Eric Helleiner is a Professor in the Department of Political Science at the University of Waterloo. He received his B.A. in Economics and Political Science from the University of Toronto, and his M.Sc. and Ph.D. from the Department of International Relations of the London School of Economics.
His single authored books include The Contested World Economy: The Deep and Global Roots of International Political Economy (Cambridge, 2023), The Neomercantilists: A Global Intellectual History (Cornell, 2021), States and the Reemergence of Global Finance (Cornell, 1994), The Making of National Money: Territorial Currencies in Historical Perspective (Cornell, 2003), Towards North American Monetary Union? The Politics and History of Canada’s Exchange Rate Regime (McGill-Queen’s, 2006), The Forgotten Foundations of Bretton Woods: International Development and the Making of the Postwar Order (Cornell, 2014), and The Status Quo Crisis: Global Financial Governance After the 2008 Meltdown (Oxford, 2014).

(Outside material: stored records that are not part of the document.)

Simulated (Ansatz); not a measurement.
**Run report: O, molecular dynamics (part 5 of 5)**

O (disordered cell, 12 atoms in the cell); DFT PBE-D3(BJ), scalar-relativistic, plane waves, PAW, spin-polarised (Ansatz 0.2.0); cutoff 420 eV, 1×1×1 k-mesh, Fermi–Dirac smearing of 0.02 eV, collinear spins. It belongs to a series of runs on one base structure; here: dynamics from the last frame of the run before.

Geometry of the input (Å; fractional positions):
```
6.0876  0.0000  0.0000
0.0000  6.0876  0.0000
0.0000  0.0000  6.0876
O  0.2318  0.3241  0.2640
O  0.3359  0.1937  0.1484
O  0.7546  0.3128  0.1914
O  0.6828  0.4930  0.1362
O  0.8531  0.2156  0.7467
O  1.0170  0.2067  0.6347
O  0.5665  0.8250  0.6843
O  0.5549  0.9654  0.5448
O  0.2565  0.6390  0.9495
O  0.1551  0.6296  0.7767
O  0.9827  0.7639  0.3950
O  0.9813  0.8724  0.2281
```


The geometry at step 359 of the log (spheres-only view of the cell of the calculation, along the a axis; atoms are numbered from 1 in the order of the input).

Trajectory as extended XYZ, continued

He is also co-editor of Nation-States and Money (1999), Economic Nationalism in a Globalizing World (2005), The Future of the Dollar (2009), Global Finance in Crisis: The Politics of International Regulatory Change (2010), The Great Wall of Money: Politics and Power in China’s International Monetary Relations (2014) and Governing the World’s Biggest Market: The Politics of Regulating Derivatives Markets After the 2008 Crisis (2018). He has edited/co-edited a number of special issues/sections of journals on the following topics: The Political Economy of International Capital Mobility (1994), The Geopolitics of North-South Monetary Relations (2002), The Dollar’s Destiny as a World Currency (2008), The Geopolitics of Sovereign Wealth Funds (2009), Crisis and the Future of Global Financial Governance (2009), and The Greening of Global Financial Markets? (2011).
He has also published over 100 journal articles and book chapters, and has been a member of the Warwick Commission on International Financial Reform and the High Level Panel on the Governance of the Financial Stability Board. He has received the IPE Distinguished Scholar Award (International Studies Association), Killam Research Fellowship, the CPSA Prize in International Relations, the Trudeau Foundation Fellows Prize, the Donner Book Prize, the Francesco Guicciardini Prize for Best Book in Historical International Relations, the Excellence in Arts Award, the Marvin Gelber Essay Prize in International Relations, and the Symons Award for Excellence in Teaching. He has been elected as a Fellow of the Royal Society of Canada and has been a Canada Research Chair and a CIGI Chair. He is presently co-editor of the book series Cornell Studies in Money, and has served as co-editor of the journal Review of International Political Economy and associate editor of the journal Policy Sciences. He has taught courses on topics such as global politics, international political economy, globalization, global governance, politics of global finance, and the state and economic life.